Competitive races and ballot measures are fueling spending that, especially in Ohio, Pennsylvania, California, Rhode Island and Connecticut, could exceed advertising inventory and force other local marketers off the air.

"We see more races on the air earlier, more groups engaging. It looks like the last 30 days and we are still 60 days out," said Evan Tracey, chief operating officer of TNS Media Intelligence's Campaign Media Analysis Group.

Nick Ulmer, general sales manager for Louisville, Ky., NBC affiliate WAVE-TV, said the station has already had to preempt some regular advertising fit in all the political ads for some hot congressional races as well as a mayoral race and two circuit-judge races. And problems could increase as Election Day (Nov. 7) approaches.

"The market is tight," Mr. Ulmer said, adding that as much as 45% of the station's October advertising inventory may be political ads.

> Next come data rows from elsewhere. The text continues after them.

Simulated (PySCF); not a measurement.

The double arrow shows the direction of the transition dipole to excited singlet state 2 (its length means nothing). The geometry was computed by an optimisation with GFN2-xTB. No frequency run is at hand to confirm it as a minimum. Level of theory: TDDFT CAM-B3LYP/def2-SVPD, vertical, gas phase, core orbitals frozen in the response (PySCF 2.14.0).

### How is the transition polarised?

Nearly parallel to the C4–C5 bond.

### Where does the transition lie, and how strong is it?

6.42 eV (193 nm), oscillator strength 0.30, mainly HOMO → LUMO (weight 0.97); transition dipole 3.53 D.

Mr. Tracey said the problems could be especially intense this year as 36 gubernatorial races and other state-office races get added to an intense battle between Democrats and Republicans for control of the Senate and House. He said in some states the problems likely will be statewide. In other markets, specific regions will be far more affected. He cited TV stations in upstate New York; Des Moines, Iowa; Louisville and Paducah, Ky.; and South Bend, Ind.

Democrats and Republicans both say President George W. Bush's poll numbers, combined with public unhappiness about the Iraq war, gas prices and local issues, are making this year's Congressional races more competitive and harder fought, with Republicans digging in to maintain control and Democrats waging an all-out battle to win more seats.

'Playing offense'

"It's more competitive in more states," said Phil Singer, communications director of the Democratic Senatorial Campaign Committee. "We are playing offense and taking aggressive steps to bring our message to the voters." He said the Democratic Party committee challenged one Senate incumbent in 2004 and is challenging eight this time.

Brian Nick, communications director for the National Republican Senatorial Committee, said Republicans are also spending more and doing more. "We are spending more money overall on races than last cycle," said Mr. Nick, though he declined to provide details on spending.

Some of the additional money is going toward websites. The party has used the Bivins Group to create sites that attack Democratic Reps. Sharrod Brown (faroutbrown.com) in Ohio and Harold E. Ford Jr. (fancyford.com) in Tennessee in their races for Senate posts. Both politicians are attempting to jump from the House to the Senate.

Still, the bulk of the money is going toward TV ads.

Mr. Tracey had originally predicted spending could reach $1.4 billion this election cycle, potentially topping the $1.7 billion spent in 2004, a presidential election year. But at the Television Bureau of Advertising in New York last week, he revised the total to $1.6 billion.

"The likelihood of us going past 2004 is high," he said.